Immanuel Kant also had an important influence on the positivists, both positive and negative. On the negative side, Kant was often treated by the postivists as something of a punching bag in their early debates, and Kant's doctrine of synthetic a priori truths was the doctrine they most wished to overthrow. On the positive side, Kant's views about the nature of physical objects pervaded the "protocol sentence" debate, and Kantian views about the relationship between philosophy and science were shared by the positivists to some degree.
Another less well-known factor that has triggered logical positivism was the urgency to give solution to new philosophical issues raised by new scientific developments. Vienna Circle under the influence of Moritz Schlick and Berlin Circle under the influence of Reichenbach consisted of scientists, mathematicians, and scientists turned philosophers; and they shared common goal to mend newly raised problems in philosophy of science.
Although the logical positivists held a wide range of beliefs on many matters, they were all interested in science and skeptical of theology and metaphysics. Early on, most logical positivists believed that all knowledge is based on logical inference from simple "protocol sentences" grounded in observable facts. Many logical positivists supported forms of materialism, metaphysical naturalism, and empiricism.
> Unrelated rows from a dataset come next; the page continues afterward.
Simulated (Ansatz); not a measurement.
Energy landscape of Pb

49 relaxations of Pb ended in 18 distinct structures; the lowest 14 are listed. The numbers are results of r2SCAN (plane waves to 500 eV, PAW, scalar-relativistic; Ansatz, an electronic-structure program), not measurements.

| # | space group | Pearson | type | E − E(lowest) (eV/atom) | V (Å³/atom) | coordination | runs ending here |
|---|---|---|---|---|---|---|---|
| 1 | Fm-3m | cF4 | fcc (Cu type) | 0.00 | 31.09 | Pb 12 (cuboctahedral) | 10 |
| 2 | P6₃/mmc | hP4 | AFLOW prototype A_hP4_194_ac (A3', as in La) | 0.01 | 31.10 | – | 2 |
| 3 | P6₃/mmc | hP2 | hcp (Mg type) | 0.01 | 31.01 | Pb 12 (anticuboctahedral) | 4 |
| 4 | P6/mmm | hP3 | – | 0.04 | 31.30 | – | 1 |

Perhaps the view for which the logical positivists are best known is the verifiability criterion of meaning, or verificationism. In one of its earlier and stronger formulations, this is the doctrine that a proposition is "cognitively meaningful" only if there is a finite procedure for conclusively determining whether it is true or false. An intended consequence of this view, for most logical positivists, is that metaphysical, theological, and ethical statements fall short of this criterion, and so are not cognitively meaningful. They distinguished cognitive from other varieties of meaningfulness (e.g. emotive, expressive, figurative), and most authors concede that the non-cognitive statements of the history of philosophy possess some other kind of meaningfulness. The positive characterization of cognitive meaningfulness varies from author to author. It has been described as the property of having a truth value, corresponding to a possible state of affairs, naming a proposition, or being intelligible or understandable in the sense in which scientific statements are intelligible or understandable.
Another characteristic feature of logical positivism is the commitment to "Unified Science"; that is, the development of a common language or, in Neurath's phrase, a "universal slang" in which all scientific propositions can be expressed. The adequacy of proposals or fragments of proposals for such a language was often asserted on the basis of various "reductions" or "explications" of the terms of one special science to the terms of another, putatively more fundamental one. Sometimes these reductions took the form of set-theoretic manipulations of a handful of logically primitive concepts; sometimes these reductions took the form of allegedly analytic or a priori deductive relationships.. A number of publications over a period of thirty years would attempt to elucidate this concept.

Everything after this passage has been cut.